Gentrification and D.C.’s Green-line Metro Stations

In a story produced by WAMU, American University’s radio station, it has been found that there is growth in both commercial and residential sectors around D.C’s green-line metro stations. WAMU is a public radio station that services the greater Washington, D.C. metropolitan area; making it a reliable source because of their proximity to the area and its relationship with American University which has resources for research. First, the article looks at two metro stations on D.C’s green-line; Navy Yard and Waterfront which have seen a burst in construction and population boom over the last 15 years. There two metro stops, which are close in proximity, have been met in recent years with the development of a $2 billion mixed-use center along the Southwest Waterfront (where the stations are located). From further research and personal knowledge , as of 2017 the new development has over 1,000 housing units, luxury retail, dining and grocery options, office space, and a concert hall.

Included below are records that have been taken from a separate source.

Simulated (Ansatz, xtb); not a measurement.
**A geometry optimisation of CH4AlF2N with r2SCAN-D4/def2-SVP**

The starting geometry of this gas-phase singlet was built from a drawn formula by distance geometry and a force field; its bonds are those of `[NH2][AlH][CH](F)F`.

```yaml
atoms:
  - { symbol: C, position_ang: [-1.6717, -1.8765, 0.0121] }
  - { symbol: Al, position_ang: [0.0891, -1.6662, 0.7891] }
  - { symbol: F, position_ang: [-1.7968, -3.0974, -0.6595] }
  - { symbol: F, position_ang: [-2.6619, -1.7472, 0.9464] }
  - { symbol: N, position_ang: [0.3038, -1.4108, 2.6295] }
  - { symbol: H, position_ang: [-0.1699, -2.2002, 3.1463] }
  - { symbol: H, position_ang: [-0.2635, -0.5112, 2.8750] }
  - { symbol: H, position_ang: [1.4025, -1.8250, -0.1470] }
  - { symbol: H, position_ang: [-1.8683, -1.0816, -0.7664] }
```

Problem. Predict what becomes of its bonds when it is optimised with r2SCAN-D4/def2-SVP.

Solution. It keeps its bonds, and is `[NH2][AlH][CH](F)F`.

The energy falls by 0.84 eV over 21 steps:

The story then compares other stations along the green-line to show the differences in redevelopment in D.C. It notes that with the development of the stations mentioned above; Navy Yard and Waterfront,  black residents have been moved out and white residents in. Other stations along this metro line; Shaw, Petworth and U-Street have seen a “renewal with the people. This means these particular neighborhoods, which are historically black neighborhoods  are working to be improved, not completely gutted.

The article is important in understanding gentrification in D.C., because as mentioned before it showcases two different processes. One where residents are displaced completely and another where neighborhoods are improved or changed in harmony with their existing infrastructure and residents.

The article also adds historical context to the relationship between gentrification in the city and the city’s metro system. Metro construction, as detailed in the story has  “destroyed” and interrupted many neighborhood businesses, because of road blockages, ugly construction and loud noises. Now, the same access that metro provides because of construction also threatens to make the areas so desirable, especially to young professionals, that high rents eventually displace longtime residents. This context is important to know in relation to the topic of gentrification in D.C. because it shows how gentrification is not a new phenomena in the city.